Random-Generator Interface similar to the ClockInterface

56 views
Skip to first unread message

Andreas Heigl

unread,
Sep 26, 2022, 2:46:39 AM9/26/22
to php...@googlegroups.com
Hey all.

A recent twitter-thread[1] left me thinking that while we have by now
multiple Clock-implementations to ease testing with Dates and times
there is not really a way currently to ease testing with randomnes.

PHP itself provides the random_int and random_bytes functions and some
libraries provide additional sources of randomnes. But there is no way
of being able to "assert a certain random value" which makes functions
requiring randomness hard to test.

ANd so far I have not found any interoperability standard in that
direction in the PHP-Ecosystem. There are some libraries (not a huge
number) but I did not find an interface for interoperability and better
testing.

I would therefore like to propose a "RandomGeneratorInterface" similar
to the "CLockInterface" in that it provides an interface that can then
be used to either inject a "SystemRandomGenerator" or a
"FrozenRandomGenerator" into a class to further down be able to use
predefined randomness-values to be able to write meaningful and reusable
tests as well as use a decent randomness-value.
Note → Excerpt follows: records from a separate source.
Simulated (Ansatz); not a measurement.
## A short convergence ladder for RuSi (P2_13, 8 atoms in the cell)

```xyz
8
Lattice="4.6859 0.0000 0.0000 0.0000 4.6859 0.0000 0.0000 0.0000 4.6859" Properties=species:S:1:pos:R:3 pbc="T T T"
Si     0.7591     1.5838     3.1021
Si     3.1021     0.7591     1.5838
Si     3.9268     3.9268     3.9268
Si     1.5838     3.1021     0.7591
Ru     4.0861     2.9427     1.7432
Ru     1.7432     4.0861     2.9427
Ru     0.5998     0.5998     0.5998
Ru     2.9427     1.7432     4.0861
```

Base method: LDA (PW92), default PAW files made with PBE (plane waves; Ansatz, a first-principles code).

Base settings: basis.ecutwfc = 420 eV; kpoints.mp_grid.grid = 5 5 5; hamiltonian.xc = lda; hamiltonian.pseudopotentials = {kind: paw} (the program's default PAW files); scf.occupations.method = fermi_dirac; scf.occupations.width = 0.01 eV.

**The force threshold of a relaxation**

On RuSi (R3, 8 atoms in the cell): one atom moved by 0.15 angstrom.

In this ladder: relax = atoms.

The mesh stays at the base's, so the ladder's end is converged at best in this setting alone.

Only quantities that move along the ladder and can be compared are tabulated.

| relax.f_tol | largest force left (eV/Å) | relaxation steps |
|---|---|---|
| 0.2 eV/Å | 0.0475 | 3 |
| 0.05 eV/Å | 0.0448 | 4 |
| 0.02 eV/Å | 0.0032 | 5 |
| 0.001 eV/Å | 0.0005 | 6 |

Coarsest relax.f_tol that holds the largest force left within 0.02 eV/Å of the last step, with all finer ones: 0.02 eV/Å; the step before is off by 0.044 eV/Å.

The added advantage can be that future improvements on
randomness-generation can easily be used in applications as only a new
implementation of the RandomGeneratorInterface needs to be injected.

My current idea of an interface would look like this, but this is open
for debate within a working group.

interface RandomGeneratorInterface {

public function generateInt(int $min = PHP_INT_MIN, int $max =
PHP_INT_MAX): int;
public function generateBytes(int $length = 64): string;
public function generateString(int $length = 64, $chars =
[a-zA-Z0-9]): string;
}

This interface is influenced by Anthony Ferraras random-lib[2] as well
as by the PHP-internal CSPRNG-functions.

Is this something the FIG would benefit from?

Looking forward to a discussion.

Cheers

Andreas


[1]: https://twitter.com/ramsey/status/1574099413861306368
[2]: https://packagist.org/packages/ircmaxell/random-lib
--
,,,
(o o)
+---------------------------------------------------------ooO-(_)-Ooo-+
| Andreas Heigl |
| mailto:and...@heigl.org N 50°22'59.5" E 08°23'58" |
| https://andreas.heigl.org |
+---------------------------------------------------------------------+
| https://hei.gl/appointmentwithandreas |
+---------------------------------------------------------------------+

Bruce Weirdan

unread,
Sep 26, 2022, 3:00:59 AM9/26/22
to php...@googlegroups.com
On Mon, Sep 26, 2022 at 2:46 AM Andreas Heigl <and...@heigl.org> wrote:
>
> while we have by now
> multiple Clock-implementations to ease testing with Dates and times
> there is not really a way currently to ease testing with randomnes.
>
> PHP itself provides the random_int and random_bytes functions and some
> libraries provide additional sources of randomnes. But there is no way
> of being able to "assert a certain random value" which makes functions
> requiring randomness hard to test.
>
> ANd so far I have not found any interoperability standard in that
> direction in the PHP-Ecosystem. There are some libraries (not a huge
> number) but I did not find an interface for interoperability and better
> testing.

Isn't it already covered natively by https://wiki.php.net/rfc/rng_extension?

Andreas Heigl

unread,
Sep 26, 2022, 3:28:47 AM9/26/22
to php...@googlegroups.com
Hey Bruce

Thanks for the feedback!
IMO Yes and No.

The rng_extension describes the Random\Engine interface. This interface
has only the `generate` method which returns a string. The length of
this string can not be specified.

In general the idea of the whole package was to "Create a single
Randomizer class which provides various randomization methods (like get
int/bytes, shuffle string/arrays). This class will take an Engine
interface in the constructor which can be swapped based on users needs.
Some essential RNG engines will be prepackaged for convenience but an
Interface will also be provided so that algorithms can be easily added."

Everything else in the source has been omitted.